A southern experience: part two

st Island sketch

The weather changed to wild winds and rain on our last day on Stewart Island. Foveaux Strait was difficult even in fine weather; but foul? There was nothing to do but wait. So, I sat for a while sketching the view out the window, hoping the small plane would not be grounded come morning. My husband and I were continuing on to The Catlins, a stunning coastal region, with wildlife, native bush, and splendid beaches we were itching to explore.


Waipapā Point lighthouse

Flying back to Invercargill was a great experience, as the plane wobbled and shuddered its way across the strait. I yelped at one surprising dip, but the pilot knew what he was doing and managed those wind gusts just fine. We said goodbye to the others at the airport and claimed our rental car. First port of call was Waipapā Point. Macrocarpa trees, normally planted as windbreaks lay flattened to our right. We were blown across the lighthouse carpark where people were gathered at a noticeboard. It told us the weather here was bleak, unforgiving and challenging. Got that. We learned that within those flattened trees, lay the foundation of the home where a lighthouse keeper and his family once lived. The macrocarpas would have towered feet above their heads back then. But long before any lighthouses were built along this treacherous coastline, or Europeans came to hunt seals and whales, Ngāi Tahu were the guardians of this coast.

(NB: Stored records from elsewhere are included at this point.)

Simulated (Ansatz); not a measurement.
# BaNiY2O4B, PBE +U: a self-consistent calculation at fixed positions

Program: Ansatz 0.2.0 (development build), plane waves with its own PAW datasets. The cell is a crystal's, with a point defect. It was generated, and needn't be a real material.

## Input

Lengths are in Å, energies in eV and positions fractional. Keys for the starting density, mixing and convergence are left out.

We continued on the Scenic route to Curio Bay, where we’d be staying a couple of days.


This was the view from our Salt House motel windows, which were a wall of opening doors. How lucky were we to have chosen this place. The bay and surrounding area is famed for dolphins, seals and yellow-eyed penguins.  The wind was wild, the spray flying off the breakers, and surfers were the only creatures enjoying the water that we could see. We set out early for a walk the next day, the wind pushing us along the sand. Still no dolphins. We climbed up a bank and headed towards the penguin boardwalk, where in special viewing boxes were installed along the high fence. We lifted flap after flap. No penguins to be seen, so head down and onto the petrified forest viewing platform. Five minutes later, hail hit us in a squall, and we rushed for shelter in the high flax bushes.

cofBack to the motel, get in the car, and time for coffee a little way up the road. This cafe is a great place to pause a journey. But don’t expect to see a spectacle when you seek out the nearby falls, as some prankster named them. With coffee, and drier hair, we jumped back in the car, as we weren’t going to let a bit of bad weather deter us from more sightseeing, and more waterfalls.


Mclean Falls is a 40min return walk from the carpark and well worth viewing.


McLean Falls

It was onto Florence Hill lookout from there, where the wind could have whipped a car door off. My husband braved the weather to capture the spectacular views along the coast. Thanks Kerry.


From Florence Hill

The weather did force us back to the motel, where we wrote, checked photos, and had a snooze, before heading out to Niagara Falls cafe for dinner. Not to worry, the weather was purported to be finer the next day. There was still time to spot the dolphins in the bay. I wish.

It was warmer – yeah. We headed north, stopping at Matai Falls, taking a walk along the old rail line where most of it had been hacked out by hand. Onto Purakanui, which has fantastic falls, and was the place it seemed for taking selfies. I deliberately stayed out of this image. Again, thanks Kerry, for the great photo.


Purakanui Falls

We stayed at Pounawea for the next two nights, driving to various beaches and landmarks during that stay. Some roads were unsealed, winding and narrow, and I hoped camper vans had the sense to stay off them. One of the most scenic and memorable visits we made, was to the lighthouse at Nugget Point. The weather had turned curly again, and we walked the coastal path in steady rain. It made the walk more interesting in some ways, although, once again we missed out on seeing any penguins. We did see dark blobs on the rocks, that my husband swore were seals. I should have read the brochure before setting out, which said that binoculars were recommended. As the vista was a moist tonal range of greys on the day, and the photographs taken similar. I decided to do a pencil sketch of Nugget Point lighthouse to complete this post, as it seemed to be the perfect medium for the final illustration.

Nugget Point Lighthouse

PS.  Most visitors to The Catlins see many dolphins, seals and penguins. And although I would have loved to have seen some, I was not disappointed with my visit one little bit.